Mortgage Relief? 30-Year Rates Dip to Lowest Since May—Here’s What It Means for Buyers

Good news for house hunters: mortgage rates are finally inching in the right direction. The average rate for a 30-year fixed U.S. mortgage dropped to 6.77% this week, marking the lowest level since early May, according to mortgage giant Freddie Mac.

It’s the fourth straight week of decline, a welcome break for buyers sidelined by the high cost of borrowing. While the drop from last week’s 6.81% may seem modest, every dip helps, especially in a housing market still reeling from elevated prices and limited inventory.

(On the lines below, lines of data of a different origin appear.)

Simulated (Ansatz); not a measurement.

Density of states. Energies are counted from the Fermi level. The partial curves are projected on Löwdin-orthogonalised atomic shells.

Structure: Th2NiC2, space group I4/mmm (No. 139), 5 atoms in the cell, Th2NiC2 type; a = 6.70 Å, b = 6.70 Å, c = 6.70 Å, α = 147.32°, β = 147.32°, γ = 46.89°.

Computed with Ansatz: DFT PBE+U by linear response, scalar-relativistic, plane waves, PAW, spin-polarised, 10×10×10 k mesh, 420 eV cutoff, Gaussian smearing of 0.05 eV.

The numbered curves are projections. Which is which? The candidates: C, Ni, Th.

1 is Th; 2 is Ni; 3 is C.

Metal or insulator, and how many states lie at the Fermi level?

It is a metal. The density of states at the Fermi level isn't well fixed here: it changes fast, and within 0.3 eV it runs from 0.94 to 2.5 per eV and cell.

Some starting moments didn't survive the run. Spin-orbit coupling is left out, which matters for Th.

For context, a year ago, the same 30-year rate hovered at 6.86%, meaning today’s buyers are seeing slightly better borrowing conditions. Meanwhile, 15-year fixed mortgage rates, often favored by homeowners refinancing, fell to 5.89%, down from 5.96% last week.

High mortgage rates have been a key drag on the housing market since 2022, when the Fed’s inflation-fighting policies sent rates soaring. That spike pushed monthly mortgage payments out of reach for many and drove home sales to their lowest level in nearly three decades.

Now, rates are cooling thanks in part to a dip in the 10-year Treasury yield—a benchmark lenders watch closely when setting loan terms. On Thursday, the yield stood at 4.28%, down from 4.58% just weeks earlier.

Despite this encouraging trend, mortgage rates still hover near this year’s high of just over 7%. The low point so far? A brief dip to 6.62% in early April.

Still, with rates slowly retreating, buyers and refinancers alike may find more breathing room in the weeks ahead, especially if bond yields continue to slide and inflation pressures ease.